The other day I wrote a post full of pain and frustration. My account of the "Evil" ghost was a slightly forced writing on my part in an attempt to relieve myself of the headaches and dreams and general tense feelings I was getting from being frustrated with other people and myself. Other people for certain behaviors of theirs that brought me pain and myself for allowing things to effect me so greatly.
Writing it brought me no relief, actually. In fact the piece itself became this frustrating thing that made my head pulse uncomfortably just to think of it. Later that night as I lay sleepless, unable to enjoy the comfort of bed and the good company I was in (I was over a dearest friend of mines house for a sleepover at the time) as I could only recount in my head constantly my frustration and my attempts at pushing myself past the limits of caring to completely NOT care for these people in order to relieve my pain (to no avail)...I came to a resolve. I had to sleep and I had to resolve this, neither I could do in the state I was in. Teetering between love and hate is a terribly uncomfortably process.
So, I resolved to solve this once and for all. For the time being I let all my feelings rest, my desperate want for change and my anger of the lack there of. I resolved that during my time of sleep the answers to my problem would be revealed to me somehow and in the morning I would awake anew, ready to receive and enact my answer.

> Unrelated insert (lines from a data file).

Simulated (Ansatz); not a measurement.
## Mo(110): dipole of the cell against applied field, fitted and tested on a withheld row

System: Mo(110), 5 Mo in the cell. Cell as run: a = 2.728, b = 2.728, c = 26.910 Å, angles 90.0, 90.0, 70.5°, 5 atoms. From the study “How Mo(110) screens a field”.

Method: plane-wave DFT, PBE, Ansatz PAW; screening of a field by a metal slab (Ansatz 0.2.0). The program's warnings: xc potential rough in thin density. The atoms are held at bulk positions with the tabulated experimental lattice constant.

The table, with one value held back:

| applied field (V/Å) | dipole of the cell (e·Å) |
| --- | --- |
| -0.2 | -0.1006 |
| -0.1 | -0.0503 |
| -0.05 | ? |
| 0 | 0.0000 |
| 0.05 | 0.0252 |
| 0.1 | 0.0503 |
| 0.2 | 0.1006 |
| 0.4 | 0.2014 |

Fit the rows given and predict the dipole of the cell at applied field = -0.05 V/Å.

I awoke early morning to the warm glow of the sunrise shining though the window and painting it's lovely hue throughout the apartment. I took a refreshing breath as I peaked my head from under the covers to take in the sight. The apartment was peacefully silent as everyone lay asleep and I was overcome with the vibrant tones of orange, yellow, and pink that offset the greys and white of the unlit room. I reflecting on the amazing week I had had, the amazing revitalizing days the sleepover had gifted me, and I thought of how the day ahead would gift me more of such amazing things. I took this truth in with deep breaths before cuddling back up with my husband and falling back into sleep until it was time to rise again to get ready for the day.
My day was off to an ideal start. I awoke revitalized with new breath and excited to explore my day and my answers. I wasn't sure how it would come to me but I knew that my resolve would draw my attention to the right places. On this day I went shopping with my sisters. We got up early to take the bus to the train to get to the Metra to meet up with their mother who (I didn't know at the time) was going to drive us all the way to Wisconsin to take advantage of their low prices. I was out with them pretty much all day, from about 9am to 10pm. Over this time I experienced many thoughts and observations. The highs and lows of the days. The fufillments and dissapointments.
At times I thought of my blog post and at times I thought of my frustration from the day before. Careful not to delve too deep into those stale emotions I took an overview of the parallel of their relevance to my day. Why did my blog post even in it's truths bring me such frustration? What was the point in trying to connect with people if they were going to bring me such frustration? I wondered....can a perfect day only be called so if it is filled flawlessly pleasing things? Certainly no relationship of mine has ever been flawlessly happy but is that to say that none of them were fulfilling and worth sticking through in the end? ...So if a perfect day is to be appreciated and remain unspoiled by it let downs, certainly this is to ring true of my perspective of dealings with other beings as well.
There was also a parallel to be seen in my feelings towards my blog post. Though my emotions were true enough at the time I couldn't help but find them to be drastic in many parts, whiny even and unappreciative of the better times I had shared with the people whom I was complaining about at the time. I struggled with punishing myself for posting it. I wondered how people would view me for saying such things and indeed how I felt about myself for the way I was handling things.I thought "Should I just take it down? But they were my feelings...even even they don't entirely capture the full picture...I mean..." I went back and forth in justifying my words and wanting to destroy them. Sound familiar to my views of how I was treating my connection to others? This of course bringing to mind how I treat others the way I treat myself.
So, what was my answer after all of this?
My answer is that the entirety of anything cannot be expressed in the snapshot of any one moment. Just as my blog post could not express all that I felt and learned about my experience with my feelings in one entry, just as a perfect day is made up of many moments in time, just as a relationship can take many turns, everything comes to reveal a vaster truth over time and experience and to focus on just one moment, one emotion, one side of things is to overlook the truths that all other pieces have brought you. So, I don't have to delete my blog posts or my friends, just let the story continue and allow things to be revealed in their own time.
Yesterday I had the thought that as Humans we just wish to experience each other in one way or another. Though I don't find that the want to experience is limited to human form as all things interact. We connect, we collide, we clash, we combine, we break and remake, we touch the surface and delve deeper, we walk through, around and over. All these things intertwine to create the true flow of life, truth, and wisdom as a whole.